In the 1850s, treaties were drawn up to define the boundaries of land Indians were reserving for themselves, closely mirroring traditional hunting grounds and tribal territories. Due to language barriers and different styles of governing, confusion reigned. The treaties supposedly gave non-Indians permission to build roads and railroads through the reservations in exchange for annuities. Despite protections promised by the treaties, settlers were encouraged to trespass on Indian lands to log, farm, ranch, and mine. The government sometimes neglected to pay the agreed-upon annuities, and when they did, they paid with low-quality or broken equipment and spoiled food.

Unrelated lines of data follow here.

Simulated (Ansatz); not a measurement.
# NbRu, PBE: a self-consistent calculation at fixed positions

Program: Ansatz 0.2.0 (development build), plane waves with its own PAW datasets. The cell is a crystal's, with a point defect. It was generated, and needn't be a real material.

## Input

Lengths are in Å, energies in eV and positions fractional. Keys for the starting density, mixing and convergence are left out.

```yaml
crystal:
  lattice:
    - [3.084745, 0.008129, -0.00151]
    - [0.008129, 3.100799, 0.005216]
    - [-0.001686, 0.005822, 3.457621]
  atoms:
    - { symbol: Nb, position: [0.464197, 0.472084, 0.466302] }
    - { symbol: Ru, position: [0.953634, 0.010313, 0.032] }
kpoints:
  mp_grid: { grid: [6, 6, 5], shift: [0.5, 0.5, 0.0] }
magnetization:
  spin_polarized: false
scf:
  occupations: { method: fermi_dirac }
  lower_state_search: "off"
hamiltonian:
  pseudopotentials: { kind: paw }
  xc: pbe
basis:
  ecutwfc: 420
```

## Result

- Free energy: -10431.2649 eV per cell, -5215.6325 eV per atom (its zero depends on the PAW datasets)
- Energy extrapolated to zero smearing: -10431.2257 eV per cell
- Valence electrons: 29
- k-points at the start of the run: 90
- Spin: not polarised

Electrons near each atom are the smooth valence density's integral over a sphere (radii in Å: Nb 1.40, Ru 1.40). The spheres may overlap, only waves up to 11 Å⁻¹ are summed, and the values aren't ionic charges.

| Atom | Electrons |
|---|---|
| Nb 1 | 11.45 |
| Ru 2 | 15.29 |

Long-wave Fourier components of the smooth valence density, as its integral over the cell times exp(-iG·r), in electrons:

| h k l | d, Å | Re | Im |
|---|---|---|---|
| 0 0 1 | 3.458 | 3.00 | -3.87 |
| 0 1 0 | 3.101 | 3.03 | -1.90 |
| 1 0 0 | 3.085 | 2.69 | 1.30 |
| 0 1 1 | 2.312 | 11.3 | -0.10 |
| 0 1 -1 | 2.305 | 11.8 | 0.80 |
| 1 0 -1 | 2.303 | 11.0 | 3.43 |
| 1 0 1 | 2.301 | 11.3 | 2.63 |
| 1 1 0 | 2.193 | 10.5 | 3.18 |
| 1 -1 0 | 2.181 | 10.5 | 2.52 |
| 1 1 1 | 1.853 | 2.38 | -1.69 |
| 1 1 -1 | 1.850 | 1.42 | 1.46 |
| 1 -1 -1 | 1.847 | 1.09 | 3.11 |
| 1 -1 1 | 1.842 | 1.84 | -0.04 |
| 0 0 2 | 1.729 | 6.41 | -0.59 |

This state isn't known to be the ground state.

The US government wanted to profit from Montana’s natural assets and gave executive orders to reduce the size of reservations and used military force to ensure compliance. The Indians did not believe in land ownership, and this caused problems as assimilation efforts pushed the Indians to settle in one place to farm or ranch. In order to free up more land for white development, Congress passed the Dawes Act in 1887, which divided tribal lands into allotments of 160 acres for each head of household and 80 acres for each single man. Any land left after these allotments were established was considered surplus and sold to white settlers. In Montana, 400,000 acres were surplused.

Many people still felt the tribes were not assimilating fast enough and felt Indian children needed to be raised like white children to speed the process along. Indian children were forcibly taken from their parents and sent to military-like boarding schools to be educated and taught to work.